For Australians, the national trauma of fires burning through 18 million hectares of bushland earlier this year is raw and ongoing. But since then the US west coast and Siberia have also burned. China, Bangladesh, India and parts of Africa have suffered catastrophic flooding. Death Valley recorded possibly the highest ever temperature on Earth, at 54.4C. In February the Antarctic temperature rose above 20C for the first time. In March the Great Barrier Reef suffered its third mass bleaching in five years. In June it was 38C inside the Arctic Circle.
None of these events can be attributed entirely to global heating, but scientists are clear that their frequency and ferocity are signs of impending climate catastrophe, of irreversible destruction. What they have warned of for decades is coming to pass.

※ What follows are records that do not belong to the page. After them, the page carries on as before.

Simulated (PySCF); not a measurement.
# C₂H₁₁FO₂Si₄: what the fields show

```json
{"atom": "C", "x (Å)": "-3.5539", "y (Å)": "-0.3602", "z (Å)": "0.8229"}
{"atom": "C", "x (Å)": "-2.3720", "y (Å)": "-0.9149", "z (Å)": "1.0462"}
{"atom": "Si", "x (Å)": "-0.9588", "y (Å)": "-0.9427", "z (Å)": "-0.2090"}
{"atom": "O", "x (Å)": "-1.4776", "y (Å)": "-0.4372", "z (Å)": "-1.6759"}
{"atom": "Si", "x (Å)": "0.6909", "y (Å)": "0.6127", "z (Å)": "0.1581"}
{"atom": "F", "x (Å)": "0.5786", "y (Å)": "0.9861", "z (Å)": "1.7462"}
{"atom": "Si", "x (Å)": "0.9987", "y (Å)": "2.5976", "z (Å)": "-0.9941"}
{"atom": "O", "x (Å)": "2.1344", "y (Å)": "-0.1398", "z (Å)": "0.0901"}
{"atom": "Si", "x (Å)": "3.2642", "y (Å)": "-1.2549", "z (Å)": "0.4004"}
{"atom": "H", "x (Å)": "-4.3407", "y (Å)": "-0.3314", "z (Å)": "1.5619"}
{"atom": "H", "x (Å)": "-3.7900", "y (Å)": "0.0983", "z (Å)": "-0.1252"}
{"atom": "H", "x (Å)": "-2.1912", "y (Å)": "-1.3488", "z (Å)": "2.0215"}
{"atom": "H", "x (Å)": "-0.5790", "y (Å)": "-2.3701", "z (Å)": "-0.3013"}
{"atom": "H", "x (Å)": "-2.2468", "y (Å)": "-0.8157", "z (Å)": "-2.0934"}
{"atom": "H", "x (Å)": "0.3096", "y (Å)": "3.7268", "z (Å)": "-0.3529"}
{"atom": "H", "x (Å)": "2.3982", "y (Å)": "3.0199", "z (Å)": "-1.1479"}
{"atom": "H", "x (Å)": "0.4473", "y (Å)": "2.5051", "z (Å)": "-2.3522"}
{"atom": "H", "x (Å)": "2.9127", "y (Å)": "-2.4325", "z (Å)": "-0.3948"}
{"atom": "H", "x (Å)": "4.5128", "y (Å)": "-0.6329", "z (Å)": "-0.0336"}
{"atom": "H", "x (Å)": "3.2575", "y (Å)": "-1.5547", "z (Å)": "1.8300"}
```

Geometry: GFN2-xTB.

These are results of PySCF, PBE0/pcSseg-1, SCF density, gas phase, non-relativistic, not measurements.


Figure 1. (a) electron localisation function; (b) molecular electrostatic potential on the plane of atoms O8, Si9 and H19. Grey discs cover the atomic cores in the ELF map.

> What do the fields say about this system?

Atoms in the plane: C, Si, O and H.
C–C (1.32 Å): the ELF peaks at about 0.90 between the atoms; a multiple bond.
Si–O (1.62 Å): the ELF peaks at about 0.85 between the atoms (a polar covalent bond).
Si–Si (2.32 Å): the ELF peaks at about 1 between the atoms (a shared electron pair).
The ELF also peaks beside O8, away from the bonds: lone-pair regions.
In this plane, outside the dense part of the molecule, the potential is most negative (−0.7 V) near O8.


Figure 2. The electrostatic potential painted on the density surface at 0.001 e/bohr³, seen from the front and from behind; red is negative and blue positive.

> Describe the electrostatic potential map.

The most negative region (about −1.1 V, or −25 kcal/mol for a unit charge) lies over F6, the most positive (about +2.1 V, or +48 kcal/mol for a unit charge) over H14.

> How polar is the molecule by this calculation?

But there’s still nothing urgent about Australia’s policies on climate and energy. We persist with the great pretence that we can continue to power industry and manufacturing with our abundant fossil fuels, ambling along with plans for a “transition” at some unspecified future time.
With business rationally resistant to the government’s urging that it invest in new coal-fired power, the government has now shifted its focus to gas as a “transition” fuel. Business isn’t rushing to invest in that either, so the prime minister is threatening to use taxpayers’ money to build a power station that will lock in gas use for 30 years. He’s promising to push through the development of five huge new gas fields, including the Beetaloo Basin in the Northern Territory, which alone contains gas reserves sufficient to power Australia for 200 years. Little wonder he is reluctant to put a date on when we might finally reach net zero greenhouse gas emissions.
Gas, the prime minister Scott Morrison insists, is a fuel that “chose itself”. But of course it didn’t. It was chosen by a manufacturing taskforce comprising executives with strong links to the gas industry.
These choices – a gas-fired recovery, a government picking technologies, no pricing mechanism to drive private sector investment – are not what most in the business community want. That these policies are not what anyone concerned about the environment wants goes without saying.